More Simple Ideas to Improve Student Motivation
The link is at the bottom, below I am just including the new ideas (not already presented Monday or Tuesday).
- Create a threat-free environment. While students do need to understand that there are consequences to their actions, far more motivating for students than threats are positive reinforcements. When teachers create a safe, supportive environment for students, affirming their belief in a student’s abilities rather than laying out the consequences of not doing things, students are much more likely to get and stay motivated to do their work. At the end of the day, students will fulfill the expectations that the adults around them communicate, so focus on can, not can’t.
- Change your scenery. A classroom is a great place for learning, but sitting at a desk day in and day out can make school start to seem a bit dull for some students. To renew interest in the subject matter or just in learning in general, give your students a chance to get out of the classroom. Take field trips, bring in speakers, or even just head to the library for some research. The brain loves novelty and a new setting can be just what some students need to stay motivated to learn.
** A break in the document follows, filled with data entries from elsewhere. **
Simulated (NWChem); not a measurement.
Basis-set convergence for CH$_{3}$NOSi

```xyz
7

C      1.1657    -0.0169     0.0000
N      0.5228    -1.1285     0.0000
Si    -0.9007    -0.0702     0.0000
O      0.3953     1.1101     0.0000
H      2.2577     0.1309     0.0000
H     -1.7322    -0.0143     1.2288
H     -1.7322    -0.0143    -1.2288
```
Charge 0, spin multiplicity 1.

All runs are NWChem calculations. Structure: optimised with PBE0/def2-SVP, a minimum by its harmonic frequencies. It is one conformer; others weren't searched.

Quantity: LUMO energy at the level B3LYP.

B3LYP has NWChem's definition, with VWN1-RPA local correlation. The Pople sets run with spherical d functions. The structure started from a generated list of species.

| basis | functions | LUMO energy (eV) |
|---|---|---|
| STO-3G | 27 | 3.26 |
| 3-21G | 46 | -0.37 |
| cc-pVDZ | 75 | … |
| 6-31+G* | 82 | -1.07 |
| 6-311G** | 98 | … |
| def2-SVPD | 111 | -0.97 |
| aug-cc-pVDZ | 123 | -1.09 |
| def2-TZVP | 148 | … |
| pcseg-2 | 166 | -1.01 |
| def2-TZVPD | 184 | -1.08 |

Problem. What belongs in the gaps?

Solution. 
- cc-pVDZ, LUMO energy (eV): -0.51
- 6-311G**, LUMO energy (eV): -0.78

- Encourage self-reflection. Most kids want to succeed, they just need help figuring out what they need to do in order to get there. One way to motivate your students is to get them to take a hard look at themselves and determine their own strengths and weaknesses. Students are often much more motivated by creating these kinds of critiques of themselves than by having a teacher do it for them, as it makes them feel in charge of creating their own objectives and goals.
What Not to Do
So you have paid attention Monday through Wednesday and are trying to spice it up, but…
Don't use active learning without giving students insight into why you are teaching this way, especially if your class is not used to this type of learning in your class. Even if you have been doing active learning all along, what is obvious to you is still new to them.
Don’t immediately tell the students the answer and/or explanation. This is tempting when you are pressed for time and trying to finish the last half of the book in the next 2.5 weeks. They may be tired and overworked – but they should still have to think.
Don’t forget that your students are complete individuals, with multiple classes, multiple deadlines and other part-time to full-time challenges (jobs, commutes, athletics, families). Let them know that you are a complete person too – that the stress of this time of year get to you as well.
How can you stay motivated…this late in the semester…behind in grading.
Everyone has a box or drawer where they keep those special notes – special students who took the time to thank and appreciate you. Grab a coffee and reminisce.
If you stay in touch with former students on social media or other mechanisms, reach out to one. You share in their success, bask in their glory.
Reread some of last week’s SoTL in 10 minutes – remember your work life balance. Do something for you! Professionally or personally, an hour away from it all might give you the strength to push through.